Bob is absolutely right about having a properly mated trap for transfer. Hit it right on all counts. I always steered away from transfer for fear of losing a chuck. Had a small one beat me out of the gate one day, but managed to chase him down after all. I did lose one this year on a transfer using a powered lock ring trap that I made and had only used a couple of times. I was so used to 12 years of the powered door traps that never open that I totally forgot about the trap at hand. When I rolled the trap over the rings dropped, of course, and he just backed out. Felt kinda foolish. Da. Senior moment, my fault. Is 70 middle age?

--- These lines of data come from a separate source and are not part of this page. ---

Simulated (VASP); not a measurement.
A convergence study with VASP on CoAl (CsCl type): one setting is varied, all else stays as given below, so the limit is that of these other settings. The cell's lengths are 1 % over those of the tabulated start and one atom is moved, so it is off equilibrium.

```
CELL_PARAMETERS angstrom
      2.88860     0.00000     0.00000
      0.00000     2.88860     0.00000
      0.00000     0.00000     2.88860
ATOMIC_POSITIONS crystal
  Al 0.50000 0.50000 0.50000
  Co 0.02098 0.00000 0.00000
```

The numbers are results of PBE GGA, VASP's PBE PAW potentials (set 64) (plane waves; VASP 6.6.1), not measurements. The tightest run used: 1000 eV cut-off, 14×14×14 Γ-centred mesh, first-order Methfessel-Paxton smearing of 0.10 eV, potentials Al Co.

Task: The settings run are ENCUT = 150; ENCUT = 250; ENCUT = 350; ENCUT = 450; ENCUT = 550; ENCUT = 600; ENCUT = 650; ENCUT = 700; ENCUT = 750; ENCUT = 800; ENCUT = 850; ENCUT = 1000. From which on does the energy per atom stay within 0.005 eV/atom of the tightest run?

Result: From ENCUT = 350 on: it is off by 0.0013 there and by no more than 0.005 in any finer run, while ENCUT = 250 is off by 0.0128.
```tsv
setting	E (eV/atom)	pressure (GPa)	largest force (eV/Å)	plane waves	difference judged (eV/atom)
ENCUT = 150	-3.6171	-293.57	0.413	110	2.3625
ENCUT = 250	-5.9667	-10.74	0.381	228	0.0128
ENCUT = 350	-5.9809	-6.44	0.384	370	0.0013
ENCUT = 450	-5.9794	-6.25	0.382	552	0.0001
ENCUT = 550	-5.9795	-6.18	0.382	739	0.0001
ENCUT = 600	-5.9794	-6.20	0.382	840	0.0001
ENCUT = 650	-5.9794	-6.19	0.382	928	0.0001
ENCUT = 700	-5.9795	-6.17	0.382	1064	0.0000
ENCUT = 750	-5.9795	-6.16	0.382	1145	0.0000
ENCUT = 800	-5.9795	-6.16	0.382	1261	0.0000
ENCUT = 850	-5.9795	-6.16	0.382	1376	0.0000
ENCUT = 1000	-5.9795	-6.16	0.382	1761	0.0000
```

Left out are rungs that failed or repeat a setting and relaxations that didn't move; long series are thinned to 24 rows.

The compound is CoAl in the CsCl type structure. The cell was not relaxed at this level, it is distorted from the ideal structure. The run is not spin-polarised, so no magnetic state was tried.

I do now transfer a lot using a proper trap with divider tools for making the compartments, which allows for as many compartments as I need and of whatever size I want them to be. Always have to be careful since chucks will often blast out and slam the other end, which can take a transfer cage off the tailgate if you are not holding on to it. Probably safer on the ground. As mentioned above, it is nice to return the smelly trap to the location. I used to shoot the chucks when I got home, then hose the traps down, which was lot more work and counter productive.
Always nice when a client calls in a few minutes after setting for a chuck. Have had times when the phone rings before I'm a mile away. Evening is a great time to check, when they are feeding as you will see chucks and find holes in brush or deep grass that were not initially apparent to set and catch them in minutes.